Popeye [40th Anniversary Edition]
Studio: Paramount
Dec 24, 2020 Web Exclusive
Although it didn’t do that poorly at the box office, Popeye is primarily remembered as a disastrous flop. To be fair, it’s pretty terrible – but, at least it’s an immensely interesting sort of terrible.
After Columbia won an intense bidding war for the film rights to the hit stage musical Annie (based on the long-running comic Little Orphan Annie), Paramount and Disney teamed up to stick it to their rival with their own musical adaptation of a comic strip. For some reason they sought out Robert Altman, known for pulling naturalistic performances from his actors, to helm this live-action cartoon. Much wiser hiring choices were made in the casting, which enlisted Robin Williams as the super-strong sailor, a role that was supposed to elevate him from television to movie stardom.
The movie follows Popeye as he’s washed ashore in the rustic fishing village of Sweet Haven. He books a room at the boarding house owned by the Oyl family, whose daughter Olive (Shelley Duvall) is engaged to the local enforcer, Bluto (Paul Smith). While Popeye searches for the father who abandoned him at birth, he and Olive stumble across their own discarded bundle of joy, whom they name Swee’Pea, and soon realize possesses psychic powers.
Popeye does a few things really, really well. The casting is pretty superb, with each character resembling their comic strip persona to a tee – it’s hard to imagine they’d have found a more convincing Popeye or Olive Oyl. The costumes help this, too; Popeye’s massive, disfigured forearms aren’t disgusting or even distracting when realized in this real-world setting. The sets are perhaps the film’s best element, with an entire fishing village built in a cove in Malta (that you can still visit today, apparently.) The sets are incredibly detailed, and perfectly askew. (To keep things from looking too perfect, the carpenters had their measuring tape and power tools taken away when they went to build the set.)
Once you get past the production value and stellar casting, Popeye rapidly becomes pretty dismal. Even the biggest Altman fans will be among the first to admit the director was wrong for the project; his relaxed pacing does not work for what should be a high-pitched musical. At nearly two hours it feels at least 30 minutes too long, lingering on minor characters and meandering conversations. Worse than the pacing is the music, which feels equally lifeless. Although the songs are written by Harry Nilsson, they crawl – the opening musical number, sung by the inhabitants of the town, sounds just a few distorted guitars away from being a low-key doom metal track. The actors sing in their characters’ voices – including Popeye’s mumbling and Olive Oyl’s ear-piercing shrillness – so it’s hard to understand them. Tellingly enough, the director seems very dismissive of the songs in an interview recorded before his death, and included on this Blu-ray, making you wonder if he wanted to make a musical at all.

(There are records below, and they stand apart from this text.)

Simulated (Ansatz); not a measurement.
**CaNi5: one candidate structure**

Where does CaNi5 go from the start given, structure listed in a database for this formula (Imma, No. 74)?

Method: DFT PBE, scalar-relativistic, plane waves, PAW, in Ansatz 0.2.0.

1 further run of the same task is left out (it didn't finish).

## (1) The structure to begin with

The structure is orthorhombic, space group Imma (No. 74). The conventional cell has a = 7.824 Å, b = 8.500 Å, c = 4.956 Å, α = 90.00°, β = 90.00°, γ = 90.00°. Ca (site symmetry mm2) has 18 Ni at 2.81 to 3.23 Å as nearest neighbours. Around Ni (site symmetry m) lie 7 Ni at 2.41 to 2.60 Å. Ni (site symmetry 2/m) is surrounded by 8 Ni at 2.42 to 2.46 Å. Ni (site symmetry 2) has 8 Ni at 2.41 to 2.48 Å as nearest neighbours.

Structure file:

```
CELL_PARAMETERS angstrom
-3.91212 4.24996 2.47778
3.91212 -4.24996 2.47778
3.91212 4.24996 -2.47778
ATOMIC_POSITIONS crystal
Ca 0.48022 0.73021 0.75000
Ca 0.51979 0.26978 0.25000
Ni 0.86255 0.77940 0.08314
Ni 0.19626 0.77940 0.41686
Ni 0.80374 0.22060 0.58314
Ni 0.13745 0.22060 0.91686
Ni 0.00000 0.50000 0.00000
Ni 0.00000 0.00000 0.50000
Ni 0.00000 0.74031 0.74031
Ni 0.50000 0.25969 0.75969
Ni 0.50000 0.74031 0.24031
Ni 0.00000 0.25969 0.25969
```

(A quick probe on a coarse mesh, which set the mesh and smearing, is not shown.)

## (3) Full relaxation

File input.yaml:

Paramount’s 40th Anniversary Blu-ray looks fantastic, with the crisp picture helping viewers better appreciate what is, admittedly, some magnificent production design. The audio, too, is of good quality, although you’ll still have a hard time understanding some of the garbled lyrics without turning on subtitles. The extra features are where it’s at, though, newly assembled for this disc from a combination of existent materials (with Williams and Altman) and newly-recorded interviews. These include a few informative mini-docs on the movie’s production, which are quite interesting. (Williams recounts a story about the crew running out of money to pay the puppeteers who would control the movie’s giant squid, leaving Duvall to wrestle with the limp tentacles by herself.) You also get a fun photo gallery of ‘80s celebrities walking the red carpet at the movie’s LA premiere, and an option to skip directly to each of the song’s musical numbers, if you wish to subject yourself to such a thing.